A Clinton win, however, will not magically make our problems disappear. There are real issues in the communities that Rubicon serves. Some of these challenges can be addressed with support from agencies like Rubicon and our many community partners who are dedicated to helping people reach their full potential. Other challenges have nothing to do with the actual people living in marginalized communities, but the lens with which outsiders choose to view them. While the rhetoric has not reached Trump-level volume, the seeds are there and they are just as dangerous.
Over late September and early October, Buzzfeed, Fortune, the New York Post and Bay Area NPR affiliate KQED covered a story on unsafe working conditions and incidents of violence at Blue Apron’s Richmond, CA and Jersey City, NJ warehouse facilities. Despite the obvious irony of low wage workers packaging gourmet meals in dangerous working conditions for well paid professionals, the reporting in all of the coverage seemed very comfortable with the tired trope that places the blame for Blue Apron’s workplace safety violations and violence on the shoulders of its local workforce.

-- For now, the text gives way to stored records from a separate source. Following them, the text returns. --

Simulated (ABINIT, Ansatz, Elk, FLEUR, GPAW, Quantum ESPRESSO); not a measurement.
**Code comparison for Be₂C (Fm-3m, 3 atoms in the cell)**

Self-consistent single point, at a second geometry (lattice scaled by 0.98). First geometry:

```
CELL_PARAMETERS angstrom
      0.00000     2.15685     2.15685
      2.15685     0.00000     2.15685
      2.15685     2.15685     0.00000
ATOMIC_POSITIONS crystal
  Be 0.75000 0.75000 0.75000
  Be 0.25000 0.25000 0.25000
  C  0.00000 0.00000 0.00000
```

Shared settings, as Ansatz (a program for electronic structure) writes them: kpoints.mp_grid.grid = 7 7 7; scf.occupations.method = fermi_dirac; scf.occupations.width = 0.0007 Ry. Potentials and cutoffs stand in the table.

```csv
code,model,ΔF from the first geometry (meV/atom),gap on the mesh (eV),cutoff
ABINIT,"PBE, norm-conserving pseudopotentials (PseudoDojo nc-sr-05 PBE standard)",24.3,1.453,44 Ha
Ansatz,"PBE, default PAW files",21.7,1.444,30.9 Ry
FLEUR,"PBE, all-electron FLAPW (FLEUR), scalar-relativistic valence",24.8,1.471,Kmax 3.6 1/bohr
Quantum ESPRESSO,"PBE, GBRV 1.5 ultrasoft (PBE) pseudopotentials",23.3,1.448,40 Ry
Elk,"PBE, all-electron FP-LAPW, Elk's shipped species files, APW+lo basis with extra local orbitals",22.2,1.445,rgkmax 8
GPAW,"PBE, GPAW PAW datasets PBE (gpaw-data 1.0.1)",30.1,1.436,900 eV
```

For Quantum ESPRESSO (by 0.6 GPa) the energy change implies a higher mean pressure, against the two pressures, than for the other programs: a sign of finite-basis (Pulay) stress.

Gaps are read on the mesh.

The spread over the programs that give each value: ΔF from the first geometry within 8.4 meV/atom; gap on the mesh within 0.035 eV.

The Buzzfeed article describes people hired at Blue Apron’s Richmond facility as ‘ex-con’s[sic], parolees, and gang members’, and with the exception of its geographical merits, Richmond is reduced to, “a challenged town” with a “fairly high crime rate” and a “history of gang violence.” Not only is this a narrow view, it is at odds with the realities of other successful warehouse businesses in Richmond. The article notes that HelloFresh, Grace Baking, Richmond Wholesale Meat Warehouse, CostCo, Delmonte Fresh, Safeway Bread Baking, all of whom have facilities near Blue Apron’s, do not have the same problems with workplace safety and violence.
It is worth noting that the company also was cited for similar problems at the Jersey City location. Think about it -- two facilities nearly 3,000 miles apart, each experiencing high rates of violence and workplace safety hazards. Let’s not scapegoat the employees.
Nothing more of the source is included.